The tusks of the elephant come out, but they never go back. Even so are the
words of a man”.
Miss
Noble came to India in 1898 and stayed at Belur–the headquarters of the
Ramakrishna Mission near Calcutta. Here she tried to accustom herself to the
austere mode of life lived at the Ashram. She also travelled a great deal all
over the country with Swami Vivekananda and many of her observations are
recorded in her books, especially in the Footfalls of Indian History. Here
is what she says of Banaras: “Benares is an epitome of the whole Indian
synthesis of nationality. As the new-comer is rowed down the river past the
long lines of temples and bathing ghats, while the history of each is told to
him in turn, he feels, catching his breath at each fresh revelation of builded
beauty that all roads in India always must have led to Benares. In the caves of
Elephanta she found ‘the synthesis of Hinduism’; where as in the paintings of
Ajanta, she saw a ‘nobility and pity that stand alone in human history’. She
was thrilled by the quiet beauty of the ancient cities of Buddhism and by the
unsophisticated grace of Rajgirh–‘an ancient Babylon’. She also visited Punjab
and Kashmir right up to Amarnath. Travel, to Sister Nivedita, was not ‘sight
seeing’ but a study of the history and people of a place–an experience in
living. “I have had spiritual experiences that can never be forgotten. I have
sometimes listened towards that I will always remember. I have at least once
seen the supreme beauty of God”.
Miss
Noble soon accepted Hinduism and then joined the Order of Sri Ramakrishna
Paramhansa; she changed her name to Nivedita–one who is dedicated to the
service of God.
During
the bubonic plague that raged in Calcutta, Sister Nivedita organised a band of
volunteers and rendered yeoman service in relief work. At this time, Swami
Vivekananda, who was ailing, was advised a sea voyage, and both he and Sister
Nivedita set out for England. It was on this voyage that Sister Nivedita
started a close and accurate study of the Swami’s works, which she expounded so
nobly to the world thereafter in The Master as I Saw Him.
From
England, Sister Nivedita went on a lecture tour of the United States, where she
spoke to large audiences on the spirit of India as embodied in her women. On
her return to London, Sister Nivedita collected money for the school that she
wanted to start for Indian women. Soon after her return, the Swami died and
although Sister Nivedita was grief-stricken, it only strengthened her resolve to
follow in her Master’s footsteps and carry on his mission.
She
rented a house in the most orthodox quarter of Calcutta and completely
identifying herself with the people among whom she lived, she
became one of them. Not only did she teach the women who came to her school to
read and write, but also the elementary rules of hygiene and how to nurse the
sick and suffering. She gave shelter to widows and orphans in her home and her
house began to be known as the House of the Sisters.
Side
by side with her teaching, she gave public lectures and wrote books on Indian
subjects, which showed a keen and penetrating insight into Indian life.

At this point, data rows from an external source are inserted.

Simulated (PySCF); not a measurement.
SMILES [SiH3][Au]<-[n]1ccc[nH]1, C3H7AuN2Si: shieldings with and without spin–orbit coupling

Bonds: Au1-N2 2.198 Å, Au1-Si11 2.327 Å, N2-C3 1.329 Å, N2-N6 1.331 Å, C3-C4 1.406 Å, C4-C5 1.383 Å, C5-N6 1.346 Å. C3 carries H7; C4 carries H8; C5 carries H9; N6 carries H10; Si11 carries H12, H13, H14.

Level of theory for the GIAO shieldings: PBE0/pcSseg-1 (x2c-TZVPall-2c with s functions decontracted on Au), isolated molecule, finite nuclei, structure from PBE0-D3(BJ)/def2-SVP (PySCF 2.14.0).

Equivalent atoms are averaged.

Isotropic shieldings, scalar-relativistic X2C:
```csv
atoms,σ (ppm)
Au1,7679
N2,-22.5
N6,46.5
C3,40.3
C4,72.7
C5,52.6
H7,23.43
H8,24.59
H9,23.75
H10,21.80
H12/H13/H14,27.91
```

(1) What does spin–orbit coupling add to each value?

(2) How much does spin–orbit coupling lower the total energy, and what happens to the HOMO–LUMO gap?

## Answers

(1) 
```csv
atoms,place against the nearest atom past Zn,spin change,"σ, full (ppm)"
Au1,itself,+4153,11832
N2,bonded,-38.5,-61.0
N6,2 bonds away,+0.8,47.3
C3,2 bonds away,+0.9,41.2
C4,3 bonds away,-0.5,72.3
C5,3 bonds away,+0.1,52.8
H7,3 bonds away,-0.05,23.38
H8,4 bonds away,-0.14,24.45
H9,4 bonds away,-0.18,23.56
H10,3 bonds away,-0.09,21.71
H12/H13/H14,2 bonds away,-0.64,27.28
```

Although she had imbibed Indian ways and modes of life, she was objective
enough in her estimate of things Indian. She neither condemned nor praised
uncritically, but always went to the root of the matter and saw the good and
evil equally well. She loved and appreciated the beauty in Indian life, art and
literature and expounded it to the world in some of her books especially in The
Web of Indian Life which is almost the only book in England which presents
such a correct and at the same time philosophical interpretation of Indian
life. In tender and beautiful words she describes the Indian Mother: “For what
thought is it that speaks supremely to India in the great word ‘Mother’? Is it
not the vision of a love that never seeks to possess, that is, content simply
to be–a giving that could not wish return: a radiance that we do not even dream
of grasping, but in which we are content to bask, letting the eternal sunshine
play around and through us?”
Sister
Nivedita understood and loved India more than many Indians of her generation or
even of today. She preached the love of India with as much fervour as some
people preach a particular religion. Although she lived in Bengal, she had a
clear vision of the synthetic unity that is India. Again in The Web of
Indian Life she says; “Another feature of the Indian synthesis is its
completely organic character in a territorial sense. Every province within the
vast boundaries fulfils some necessary part in the completing of a nationality.
No one place repeats the specialised function of another. And what is true of
the districts holds equally good of the people as a whole, and the women in
particular. In a national character we always find a summary of the national
history. Of no country is this more true than of India.”
During
the terrible famine that overtook Bengal in 1906, Sister Nivedita, at the cost
of her own health, went visiting the distressed villages of Barisal on foot,
sometimes wading for miles through swamps and malarial water. She was attacked
by malarial fever, but in spite of it she worked and toiled unceasingly till
she breathed her last in Darjeeling on the 13th of October, 1911.
Sister
Nivedita’s was a three-fold task of service: not only did she interpret India’s
culture and heritage to the Western world, but she gave the best that is in
Western life and thought to India. And above all, she made Indians–ignorant of
their own great heritage and seeking their salvation in the superficialities of
the West–aware and conscious of themselves. Perhaps this last was her greatest
service-of helping the lost soul of India to find and reassert itself.
A
distinguished son of India–Dr. Ananda Coomaraswamy–has paid her the following
tribute: “Sister Nivedita brought to the study of Indian life and literature a
sound knowledge of Western education and social science, and an unsurpassed
enthusiasm of devotion to the peoples and ideals of her adopted
country...Sister Nivedita was not merely an interpreter of India to Europe, but
even more, the inspiration of a new race of Indian students, no longer anxious
to be Anglicized, but convinced that all real progress, as distinct from mere
political controversy, must be based on national ideals, upon intentions
already clearly expressed in religion and art.”